I’ve been trying to think what I would change about this game, even in small ways, that would make it overall a stronger piece of LiS story. I think I would have given Frank’s role to someone else - probably someone new. A few of the reappearing characters from the first game felt forced in solely because we knew they were familiar with Chloe before she reunited with Max, and while I appreciate the attempt to have Frank break out of that cameo feeling, I actually think he would have been better off on the sidelines. His portrayal in this feels inconsistent and uncharacteristic to how we meet him in the original. Here, he protects Chloe from a villain with a knife, while in his first scene in LiS, he pulls a knife on her. I think if they’d kept Frank in the margins, with more of that drug dealer presence, and given his role to, say, Thunder the bouncer, or even someone entirely new, the narrative would have been stronger. It would allow them to keep Frank true to Chloe’s later opinion of him, and also keep the players guessing as to the fate of this new character. There’s no threat when Frank is grappling with Damon because we know he survives. But with someone different, heck, maybe if you choose badly then they are actually put in danger.

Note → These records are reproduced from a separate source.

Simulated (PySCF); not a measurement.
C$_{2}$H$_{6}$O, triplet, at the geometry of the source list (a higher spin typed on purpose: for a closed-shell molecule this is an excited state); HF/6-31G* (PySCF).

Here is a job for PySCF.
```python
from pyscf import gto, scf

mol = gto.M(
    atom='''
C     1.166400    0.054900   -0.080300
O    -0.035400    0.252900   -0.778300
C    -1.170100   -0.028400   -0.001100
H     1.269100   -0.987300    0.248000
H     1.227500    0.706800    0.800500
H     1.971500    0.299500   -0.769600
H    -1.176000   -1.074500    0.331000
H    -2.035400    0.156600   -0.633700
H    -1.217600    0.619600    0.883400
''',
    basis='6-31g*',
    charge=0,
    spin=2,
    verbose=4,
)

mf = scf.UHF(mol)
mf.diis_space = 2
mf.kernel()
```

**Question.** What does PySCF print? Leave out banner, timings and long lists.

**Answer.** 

I’m don’t like looking at this as an alternate timeline - I think that’s sorta unfair to Max’s role and influence on the story. So as far as recurring characters go, I think Joyce and David are used the best, both in consistent portrayal and how they affect Chloe here. 
Due in part to their indeterminate fate, I think it’s BtS’s original characters that stand out most for me. I had a lot of fun interacting with Steph and Mikey, and figuring out how to handle the Drew situation. Skip’s story was cute, and it was cool to see Samantha involved with a pre-established character. Just a shame that most of this was sidestory stuff or inconsequential.
I’m glad they took Eliot in a different direction from Warren, though I’m not really sure what it was they wanted, there. A consistent theme in the game is the subtle and sometimes overt ways that Rachel manipulates people to get what she wants, and how Chloe’s regard for her is potentially hurting as much as it is healing. Eliot confronts Chloe about this directly, but it soon spirals into his ulterior motives and he becomes a threat. While I thought this was consistent with the way he’d been portrayed in earlier segments, and I understand that villainising that opinion works to delude Chloe further - I also wonder if it would have been more interesting to have Eliot genuinely concerned for her safety. I wonder what sort of player choices we would be given in that situation, and if the developers could still have convinced us to side with Rachel.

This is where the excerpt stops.